(Headline USA) North Carolina election officials removed former White House chief of staff Mark Meadows from the state’s voter rolls this week following a partisan investigation into whether the Republican committed election fraud.
Meadows was accused of illegally voting in North Carolina during the 2020 election by listing a mobile home in Scaly Mountain as his main address despite living full-time in Virginia.
“What I found was that he was also registered in the state of Virginia. And he voted in a 2021 election. The last election he voted in Macon County was in 2020,” Macon County Board of Elections Director Melanie Thibault said.

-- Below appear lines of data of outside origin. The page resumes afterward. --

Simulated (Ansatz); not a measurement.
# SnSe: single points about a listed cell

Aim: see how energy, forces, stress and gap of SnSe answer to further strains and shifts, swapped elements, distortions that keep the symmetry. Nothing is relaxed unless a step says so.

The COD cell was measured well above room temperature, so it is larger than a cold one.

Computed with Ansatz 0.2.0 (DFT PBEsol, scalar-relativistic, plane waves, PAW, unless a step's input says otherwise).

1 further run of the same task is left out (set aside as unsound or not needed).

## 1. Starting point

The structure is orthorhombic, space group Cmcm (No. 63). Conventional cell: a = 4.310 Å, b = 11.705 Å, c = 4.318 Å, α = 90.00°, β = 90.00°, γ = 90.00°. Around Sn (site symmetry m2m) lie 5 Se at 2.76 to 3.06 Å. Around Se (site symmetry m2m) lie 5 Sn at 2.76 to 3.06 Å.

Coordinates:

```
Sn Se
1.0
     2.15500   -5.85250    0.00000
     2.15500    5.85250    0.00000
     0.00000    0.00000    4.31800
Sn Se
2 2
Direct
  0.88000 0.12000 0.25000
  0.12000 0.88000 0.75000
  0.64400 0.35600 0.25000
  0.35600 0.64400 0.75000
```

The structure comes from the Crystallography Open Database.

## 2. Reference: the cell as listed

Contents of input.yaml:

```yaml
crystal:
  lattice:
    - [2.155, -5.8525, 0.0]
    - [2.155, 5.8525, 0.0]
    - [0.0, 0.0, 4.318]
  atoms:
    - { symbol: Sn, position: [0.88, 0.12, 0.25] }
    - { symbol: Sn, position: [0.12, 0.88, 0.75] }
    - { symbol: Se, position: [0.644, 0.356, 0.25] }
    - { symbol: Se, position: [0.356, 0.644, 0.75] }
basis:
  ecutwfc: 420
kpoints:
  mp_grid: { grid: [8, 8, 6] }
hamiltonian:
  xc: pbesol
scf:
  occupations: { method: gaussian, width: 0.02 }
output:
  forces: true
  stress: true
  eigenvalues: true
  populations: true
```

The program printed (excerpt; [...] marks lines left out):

Thibault said she removed Meadows from the voter rolls, citing General Statute 163-57, which says, “If a person goes into another state, county, municipality, precinct, ward, or other election district, or into the District of Colombia, and while there exercises the right of a citizen by voting in an election, that person shall be considered to have lost residence in that State, county, municipality, precinct, ward, or other election district from which that person removed.”
Thibault said Virginia records show that when Meadows registered in that state, he did not include information about his North Carolina registration.
He also reportedly voted absentee in the 2020 election, and requested that his North Carolina ballot be sent to Alexandria, Virginia, where he and his wife currently live.
Meadows’s wife, Debra, remains registered in North Carolina.
Potential problems with Meadows’s voter registration during the 2020 election were first reported by the New Yorker earlier this month after they interviewed the owner of the mobile home listed by the Meadows. The owner alleged that Meadows “never spent a night down there,” and that Meadows’s wife had only spent one or two nights in the home.
Meadows has not commented on the allegations.